San Diego State’s new downtown San Diego art gallery opens April 9 in the historic Electra Building at the corner of Broadway and Kettner Boulevard.  Intended to serve as an exhibition space for contemporary art and design by artists from around the world, it debuts with an exhibition of three widely known contemporary artists who are all SDSU alumni.


The SDSU Downtown Gallery opens April 9.  Photo by Jim Brady
The SDSU Downtown Gallery’s inaugural exhibition, Divergence: The Work of John Baldessari, Deborah Butterfield, and Andrea Zittel, will reflect the artists’ different styles and generations within conceptual art.  The works on display range from Baldessari’s famous text paintings to Butterfield’s horse sculptures made of found materials to Zittel’s modernist furniture installations.

“We thought it would be nice to feature their art partly because they’re three of the most highly respected contemporary artists who are working today,” says gallery curator Catherine Gleason, “and also because it makes a very nice connection between the Downtown Gallery and the university. “

THE ARTISTS


The work 2010 Monty Award recipient Deborah Butterfield is part of the inaugural exhibit at the SDSU Downtown Gallery.
As for the artists, each says he or she took something away from southern California or, more specifically, from SDSU that continues to inform their work or perspectives.

Butterfield, a San Diego native who now lives in Montana, says she is pleased to be a part of the new gallery opening. “The idea that there’s a new contemporary gallery in San Diego is good news, so to be part of it is even nicer,” she observes.

A 2010 Monty Award recipient, Butterfield remembers a welding class she took at San Diego State that significantly enhanced her abilities.

“It’s a skill I still use today and it’s what made me feel unintimidated about making art,” she remembers. “I just felt like I could build whatever I had to build.  So that was really probably my most important class.”

Zittel (’88) is from Escondido.  In a magazine article, she described herself as “a total ‘product’ of the suburban southern California culture that I grew up in - critical of this ultra consumerist culture yet seduced by it.”


Andrea Zittel is one of three alumni artists whose work is featured in the inaugural exhibition at the SDSU Downtown Gallery.
Baldessari (’53, ’57), a 2009 winner of the Golden Lion Award for Lifetime Achievement from the Venice Biennale, was born in National City and attended San Diego State in the 1950s.

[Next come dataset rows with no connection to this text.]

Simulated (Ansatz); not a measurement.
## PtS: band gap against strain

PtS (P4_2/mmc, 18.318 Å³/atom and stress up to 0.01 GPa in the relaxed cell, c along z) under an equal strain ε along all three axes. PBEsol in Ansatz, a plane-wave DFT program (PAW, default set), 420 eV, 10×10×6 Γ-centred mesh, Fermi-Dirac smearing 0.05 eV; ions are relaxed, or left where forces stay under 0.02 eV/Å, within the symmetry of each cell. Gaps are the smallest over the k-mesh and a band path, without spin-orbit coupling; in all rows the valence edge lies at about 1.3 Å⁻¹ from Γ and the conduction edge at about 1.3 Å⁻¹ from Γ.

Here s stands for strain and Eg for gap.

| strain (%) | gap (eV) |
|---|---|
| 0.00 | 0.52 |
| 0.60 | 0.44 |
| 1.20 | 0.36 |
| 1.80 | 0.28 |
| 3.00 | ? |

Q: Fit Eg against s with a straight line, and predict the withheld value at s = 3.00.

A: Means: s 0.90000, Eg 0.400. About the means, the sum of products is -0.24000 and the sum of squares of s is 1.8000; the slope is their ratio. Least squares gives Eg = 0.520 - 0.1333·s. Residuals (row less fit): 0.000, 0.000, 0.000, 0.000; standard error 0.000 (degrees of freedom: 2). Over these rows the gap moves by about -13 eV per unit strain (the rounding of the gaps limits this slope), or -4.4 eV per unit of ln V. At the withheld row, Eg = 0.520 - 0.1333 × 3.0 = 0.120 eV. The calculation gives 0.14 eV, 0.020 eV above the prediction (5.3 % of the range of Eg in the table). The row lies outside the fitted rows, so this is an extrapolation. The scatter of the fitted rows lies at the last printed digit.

“I had some great instructors, but what I mainly learned there was you really have to have practicing artists teaching art,” he says of his time on Montezuma Mesa. “I am convinced that after teaching many years you can’t teach art, but provide an ambiance where art can happen.”

A BEAUTIFUL SPACE

Curator Gleason describes the new gallery as the perfect setting to exhibit the artists’ work.


John Baldessari ('53, '57) is one of three alumni artists whose work is featured in the inaugural exhibition at the SDSU Downtown Gallery.
“It’s a really beautiful space,” she says of the 2,000 square feet donated to the university by Bosa Development Corporation. “It has really tall ceilings and windows that face out onto Broadway.  It’s just a lovely space to show contemporary art.”

Gleason says while the new gallery will make San Diego State art more accessible to the community, it will also tie SDSU into the existing downtown art scene while providing greater opportunities for SDSU students.

“Students who are taking courses in exhibition design and in curatorial practices on campus will have the opportunity to apply the knowledge they gain from those classes into a real-life experience of actually working in the gallery,” she explains. “That’s a really wonderful connection between the educational programs on campus and the programs at the gallery.”

The Divergence exhibition will be on view at the Downtown Gallery through January 3, 2011.  In addition to exhibition programming, the gallery will also provide a venue for lectures, symposia and a host of interdisciplinary events to add to the exhibitions on view.